For data-parallel applications, it is necessary to determine an appropriate data (task) division among the CPUs and accelerators. A division of the load based on simple heuristics, such as the number of cores in the GPU is usually ineffective [5]. Another solution is to use simple algorithms for task dispatching, such as greedy algorithms, where tasks are dispatched to the devices as soon as the devices become available. Such heuristics are fast and straightforward, but result in suboptimal distributions.

A more elaborate and precise load-balancing algorithm causes a higher overhead, but a better task distribution can compensate for the overhead. For instance, it is possible to determine the performance profiles for each GPU type and application task and use it to determine the amount of work given to each GPU. This profiling can be statically computed, before the execution of the application [5], or dynamically computed at runtime [1, 3, 10].

We present a Profile-based Load-Balancing algorithm for Heterogeneous Accelerator Clusters (PLB-HAC), which improves PLB-HeC [10] by removing synchronization phases, enhancing the rebalancing mechanism, and including support for Xeon Phi accelerators. The algorithm uses performance information gathered at runtime in order to devise a performance model customized for each processing device. The algorithm is implemented inside the StarPU framework [2], easing its use both on legacy applications and novel ones.

2 Related Work

In this work, we focus on the development of a dynamic algorithm with adaptability, through the use of performance models based on the processing capacity. Acosta et al. [1] proposed an algorithm for GPUs where processors record their individual execution time on periodical synchronization, to asymptotically generate the RP (Relative Power) of the processors. The main drawbacks are that asymptotic convergence causes suboptimal load distributions during several iterations and frequent synchronizations further slow down application execution.

In another work, Zhong et al. [11] use the concept of logical processors to model GPU-CPU hybrid systems. The workload is split using an FPM (Functional Performance Model) that provides a detailed performance model. The approach is limited because it requires prior information about the problem to set up the model parameters.

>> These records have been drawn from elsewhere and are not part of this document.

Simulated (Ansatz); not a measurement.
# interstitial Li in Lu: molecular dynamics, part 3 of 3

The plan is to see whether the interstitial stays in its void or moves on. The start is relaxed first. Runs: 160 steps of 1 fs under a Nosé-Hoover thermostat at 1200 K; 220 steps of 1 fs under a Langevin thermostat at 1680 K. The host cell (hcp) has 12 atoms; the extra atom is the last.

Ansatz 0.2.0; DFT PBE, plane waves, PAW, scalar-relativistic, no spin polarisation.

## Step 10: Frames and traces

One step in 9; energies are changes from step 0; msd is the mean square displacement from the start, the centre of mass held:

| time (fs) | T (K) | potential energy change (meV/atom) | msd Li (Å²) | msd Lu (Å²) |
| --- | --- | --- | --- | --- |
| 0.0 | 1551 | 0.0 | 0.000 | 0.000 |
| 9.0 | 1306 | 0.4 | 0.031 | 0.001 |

Heterogeneous Dynamic Self-Scheduler (HDSS) [3] is a dynamic load-balancing algorithm for heterogeneous GPU clusters. In an adaptive phase, it determines weights that reflect the speed of each GPU, which it uses to divide the work among GPUs in the remaining iterations. The performance model is specific to GPUs and the use of a simple weight per GPU limits the data distribution. Finally, it does not adjust the data distribution during the execution phase and synchronizations in the adaptive phase slow down application execution.

Kaleen et al. [8] proposed the naive algorithm, which executes in two phases: profiling and execution. In the profiling phase, the algorithm determines the processing rate Gr of GPUs and Cr of CPUs, which are used for data distribution in the execution phase. A second algorithm, called asymmetric algorithm, reduces the overhead of the initial phase by sharing a pool of work between CPU and GPU. Their approach is suited for CPUs and GPUs and reduces synchronizations, but the obtained performance can degrade in case of changes during the execution phase.

Fig. 1.
figure 1

Overview of the load-balancing algorithm, including the performance model evaluation, block distribution, and task execution.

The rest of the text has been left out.